Retailer Lowe's Cos. reported an 18% drop in fiscal first-quarter profit Monday as the slumping U.S. housing market and soft economy hurt sales, and it cut its full-year profit forecast.
Lowe's, the second-largest home-improvement chain behind Home Depot Inc., also pared its sales-growth forecast for this fiscal year and said earnings for the current quarter would trail the year-earlier level.
"You're looking at a difficult economy," said Douglas Christopher, an analyst with Crowell Weedon & Co.
Lowe's earnings came to $607 million, or 41 cents a share, for the quarter ended May 2, compared with $739 million, or 48 cents, a year earlier.
Analysts, on average, had expected 40 cents a share, according to Reuters Estimates.
Revenue fell 1.3% to $12 billion. Sales at stores open at least a year, a key measure of a retailer's health, declined 8.4%.
The home-improvement sector has been hurt as homeowners curb big-ticket renovations in the face of falling home values, tighter credit requirements and higher prices for basic items such as food and gasoline.
"Assuming there's no other big negatives to come, hopefully we're at or near bottom [in the housing cycle]," Lowe's Chairman and CEO Robert Niblock said.

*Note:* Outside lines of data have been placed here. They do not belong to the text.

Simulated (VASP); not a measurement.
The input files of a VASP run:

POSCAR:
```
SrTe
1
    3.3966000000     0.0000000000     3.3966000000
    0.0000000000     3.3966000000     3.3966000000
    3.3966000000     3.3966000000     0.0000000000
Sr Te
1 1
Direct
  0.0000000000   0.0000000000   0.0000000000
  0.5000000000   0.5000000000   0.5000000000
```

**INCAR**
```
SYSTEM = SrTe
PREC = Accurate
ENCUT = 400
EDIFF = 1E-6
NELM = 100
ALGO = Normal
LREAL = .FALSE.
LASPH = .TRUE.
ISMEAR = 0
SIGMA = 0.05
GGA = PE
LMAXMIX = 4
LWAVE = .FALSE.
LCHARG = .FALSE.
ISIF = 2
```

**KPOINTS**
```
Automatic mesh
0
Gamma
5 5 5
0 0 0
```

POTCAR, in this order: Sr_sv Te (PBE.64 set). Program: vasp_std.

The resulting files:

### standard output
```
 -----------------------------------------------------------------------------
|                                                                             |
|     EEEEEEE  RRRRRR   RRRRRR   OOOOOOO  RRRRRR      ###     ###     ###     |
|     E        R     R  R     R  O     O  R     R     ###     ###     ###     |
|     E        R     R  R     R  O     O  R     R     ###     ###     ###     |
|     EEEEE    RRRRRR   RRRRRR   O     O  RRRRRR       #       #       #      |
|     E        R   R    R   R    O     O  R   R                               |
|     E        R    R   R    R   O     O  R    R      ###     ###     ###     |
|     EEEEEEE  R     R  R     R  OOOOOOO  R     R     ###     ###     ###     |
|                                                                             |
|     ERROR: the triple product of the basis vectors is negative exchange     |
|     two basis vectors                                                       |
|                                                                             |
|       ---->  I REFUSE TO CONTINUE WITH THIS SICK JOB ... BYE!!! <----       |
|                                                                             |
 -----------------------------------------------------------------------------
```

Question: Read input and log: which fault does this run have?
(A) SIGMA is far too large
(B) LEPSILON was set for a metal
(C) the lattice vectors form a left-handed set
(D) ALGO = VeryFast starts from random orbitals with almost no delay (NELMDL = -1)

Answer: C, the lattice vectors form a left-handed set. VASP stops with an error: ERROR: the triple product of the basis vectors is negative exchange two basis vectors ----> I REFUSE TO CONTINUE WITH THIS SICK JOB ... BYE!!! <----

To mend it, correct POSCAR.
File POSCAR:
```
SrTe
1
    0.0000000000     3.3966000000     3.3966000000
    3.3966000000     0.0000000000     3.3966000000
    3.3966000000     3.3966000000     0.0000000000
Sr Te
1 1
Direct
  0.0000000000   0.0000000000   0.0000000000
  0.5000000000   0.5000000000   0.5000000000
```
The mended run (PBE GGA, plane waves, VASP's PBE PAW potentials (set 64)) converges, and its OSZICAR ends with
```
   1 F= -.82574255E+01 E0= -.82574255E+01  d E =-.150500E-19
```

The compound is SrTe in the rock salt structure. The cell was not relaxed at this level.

Lowe's, based in Mooresville, N.C., said it expected full-year profit per share of $1.45 to $1.55, a downward revision from its February forecast of $1.50 to $1.58 a share in February. Total annual sales are now expected to rise about 1%, down from a previous forecast of a 3% rise.
The retailer forecast profit of 54 cents to 59 cents a share for its second quarter, down from 67 cents a share a year earlier, on a total sales increase of about 1%, with same-store sales falling 6% to 8%.
Shares of Lowe's sank 64 cents to $24.25.